Off the Tenure Track
Before diving into the differential equations, it is worthwhile pausing to look back over Lewis Fry Richardson's life and career, which were no less strange and wonderful than his scientific work. He came from a prosperous family in Newcastle upon Tyne, the industrial port in the far north of England. They were Quakers, and Lewis was sent to Bootham, a distinguished Quaker boarding school, where his interests in science and natural history were cultivated by J. Edmund Clark, a prominent member of the Royal Meteorological Society. "Another master," Richardson later wrote, "left me with the conviction that science ought to be subordinate to morals."
At Cambridge, Richardson's mentor was J. J. Thomson, the Cavendish professor of physics (and the discoverer of the electron). Richardson took first-class honors in natural sciences. Later he sought a fellowship at King's College, but he was passed over. There followed a decade of short-term, low-ranking jobs in out-of-the-way places, like the succession of postdoc appointments so many graduates face today. In the end Richardson never did hold a chair at any of the major British universities.
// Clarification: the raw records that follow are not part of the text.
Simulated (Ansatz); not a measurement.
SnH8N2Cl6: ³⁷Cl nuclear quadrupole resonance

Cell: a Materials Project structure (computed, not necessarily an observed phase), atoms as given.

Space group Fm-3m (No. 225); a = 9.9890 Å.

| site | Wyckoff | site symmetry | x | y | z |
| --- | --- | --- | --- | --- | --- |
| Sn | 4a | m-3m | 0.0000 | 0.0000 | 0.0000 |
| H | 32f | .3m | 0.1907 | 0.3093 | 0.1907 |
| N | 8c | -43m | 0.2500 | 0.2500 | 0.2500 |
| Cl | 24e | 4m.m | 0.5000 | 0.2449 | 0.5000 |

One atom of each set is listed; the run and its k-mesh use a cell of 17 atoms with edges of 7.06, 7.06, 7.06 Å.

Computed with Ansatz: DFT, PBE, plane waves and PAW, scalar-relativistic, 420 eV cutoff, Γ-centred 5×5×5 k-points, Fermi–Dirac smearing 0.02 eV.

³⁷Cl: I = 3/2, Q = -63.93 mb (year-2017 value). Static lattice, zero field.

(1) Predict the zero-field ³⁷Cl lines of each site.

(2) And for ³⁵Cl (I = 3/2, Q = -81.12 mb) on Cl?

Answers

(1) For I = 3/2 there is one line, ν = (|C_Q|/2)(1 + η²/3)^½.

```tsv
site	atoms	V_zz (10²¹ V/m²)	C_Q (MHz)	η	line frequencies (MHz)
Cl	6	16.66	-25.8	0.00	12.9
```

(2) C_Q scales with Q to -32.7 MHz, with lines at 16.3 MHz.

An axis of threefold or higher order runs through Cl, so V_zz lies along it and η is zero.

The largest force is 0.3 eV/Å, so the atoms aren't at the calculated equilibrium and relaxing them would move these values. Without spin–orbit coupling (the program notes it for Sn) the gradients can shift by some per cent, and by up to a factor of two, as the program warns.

In 1913 he became superintendent of the Eskdalemuir Observatory in the Scottish Southern Uplands. Talk about out-of-the-way places! This small institution, run by the Meteorological Office, had been founded to measure variations in the earth's magnetic field, and it was deliberately put as far as possible from railroads and power lines. Richardson described it as a place of "bleak and humid solitude," but this was probably not a complaint; when he was once asked if he had any hobbies, his answer was "solitude."
In any event, the solitude was soon interrupted. "In August 1914," Richardson wrote later, "I was torn between an intense curiosity to see war at close quarters and an intense objection to killing people, both mixed with ideas of public duty and doubt as to whether I could endure danger." He requested a leave of absence but was refused. In 1916 he resigned his post and joined the Friends' Ambulance Unit.
After the war, Richardson returned to the Meteorological Office, working at the Benson research station near Oxford, but that job also ended prematurely. In 1920 the Meteorological Office was put under military administration, and Richardson felt compelled to resign again. After that, he never got back on the tenure track.
Some biographers emphasize the price that Richardson paid for his convictions. According to family members, his pacifist principles cost him a university appointment. Family memoirs also describe an anguished moment when he destroyed his research on atmospheric turbulence because it was attracting the attention of "the 'poison gas' experts." On the other hand, it would be misleading to portray Richardson as an outcast from the scientific establishment. He was elected a Fellow of the Royal Society; he served as secretary of the Royal Meteorological Society; he had well over 100 scholarly publications (recently collected in two fat volumes by Cambridge University Press). Today there is a Richardson Institute for Peace Studies and Conflict Resolution, and one of the dimensionless numbers of fluid mechanics is called the Richardson number.
Whether for reasons of conscience or pure predilection, Richardson did turn away from work in meteorology after the mid-1920s. He took a degree in psychology (at age 48), and then for the last 15 years of his life focused on the study of war and its prevention. He took a mathematical approach to these problems as well. For most people, the idea that mathematics might be the key to world peace seems naive and implausible, but maybe we shouldn't be too quick to give up on it. In Richardson's day, mathematics also looked like an outlandishly unsuitable tool for weather forecasting.